LAWRENCE, Kan. ― University of Kansas students will not have to pay a $25-per-semester fee for athletics, but they will have to pay two other new fees in the fall, Chancellor Bernadette Gray-Little said.
The chancellor said Thursday that she would uphold a March 12 vote by the Student Senate to eliminate the $25 fee that began in the late 1970s to support women’s and non-revenue sports. The fee raised about $1.1 million in 2013 for the Kansas athletics department.
However, Gray-Little also said students will be charged $12 per semester to pay off debt on the Student Recreation Fitness Center and $7 to support university athletics programs, The Lawrence Journal-World reported.
Gray-Little said she wanted to honor the senate’s role as representatives of university students. But she said the vote annulled an April 2004 fee agreement that Kansas Athletics used to pay for the recreation center expansion. The $12 Student Recreation and Fitness Center Fee will help cover bonds for the project, which require annual payments of $470,000 until 2027.
The $7 Kansas Athletics Fee would decrease the athletic department’s revenue from student fees by $340,000, Gray-Little said.
“This change eliminates almost half of the net fee that went to Kansas Athletics, while ensuring students will continue to provide a measure of support to athletics programs in recognition of the role intercollegiate sports play in the lives of students,” she said.
Student leaders voted the rescind the $25-per-semester fee because they said Kansas Athletics Inc., the operating arm of the athletics department, makes enough revenue to support women’s sports.

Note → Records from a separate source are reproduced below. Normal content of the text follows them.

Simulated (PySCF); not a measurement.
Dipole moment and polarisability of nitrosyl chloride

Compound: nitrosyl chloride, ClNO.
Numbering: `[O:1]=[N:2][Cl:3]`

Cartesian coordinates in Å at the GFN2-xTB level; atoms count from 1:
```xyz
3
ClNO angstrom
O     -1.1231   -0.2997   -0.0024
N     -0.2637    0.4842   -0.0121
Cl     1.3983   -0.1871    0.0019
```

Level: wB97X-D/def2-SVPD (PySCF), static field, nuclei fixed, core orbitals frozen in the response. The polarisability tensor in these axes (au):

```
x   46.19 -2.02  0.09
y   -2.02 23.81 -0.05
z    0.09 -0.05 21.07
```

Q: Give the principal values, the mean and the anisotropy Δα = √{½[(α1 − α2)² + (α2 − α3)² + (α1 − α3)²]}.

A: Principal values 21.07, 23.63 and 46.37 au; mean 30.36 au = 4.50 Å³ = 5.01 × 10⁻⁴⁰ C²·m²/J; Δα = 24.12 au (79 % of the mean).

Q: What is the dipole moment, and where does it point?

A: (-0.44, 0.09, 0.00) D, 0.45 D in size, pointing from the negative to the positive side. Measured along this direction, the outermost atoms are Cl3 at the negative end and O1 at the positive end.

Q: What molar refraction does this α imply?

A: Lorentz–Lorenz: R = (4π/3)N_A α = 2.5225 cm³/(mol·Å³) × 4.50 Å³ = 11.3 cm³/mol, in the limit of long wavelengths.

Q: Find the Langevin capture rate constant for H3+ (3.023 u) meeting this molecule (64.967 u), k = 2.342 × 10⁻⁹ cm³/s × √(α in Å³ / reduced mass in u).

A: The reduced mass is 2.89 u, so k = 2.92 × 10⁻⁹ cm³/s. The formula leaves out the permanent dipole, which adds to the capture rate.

Student body president Marcus Tetwiler and student body vice president Emma Halling said in a statement that the appreciated the chancellor’s respect for the “will and autonomy” of students.
“Clearly, the chancellor’s decision represents a compromise in which neither Kansas Athletics nor Student Senate received what we initially desired,” the senate leaders said. “However, we are pleased with the strengthened lines of communication we have cultivated with the chancellor and university administration throughout this process.”
With the chancellor’s decision, required campus fees will be $453.54 per semester beginning in the fall, an increase of $12.49 from this school year.
Increased ticket prices for students is one possibility for recovering some of the lost revenue, associate athletic director Jim Marchiony said.
“The student government leaders told us more than once that they wanted the students who buy tickets to bear the brunt of this cost, but we haven’t decided yet what we’ll do going forward,” he said.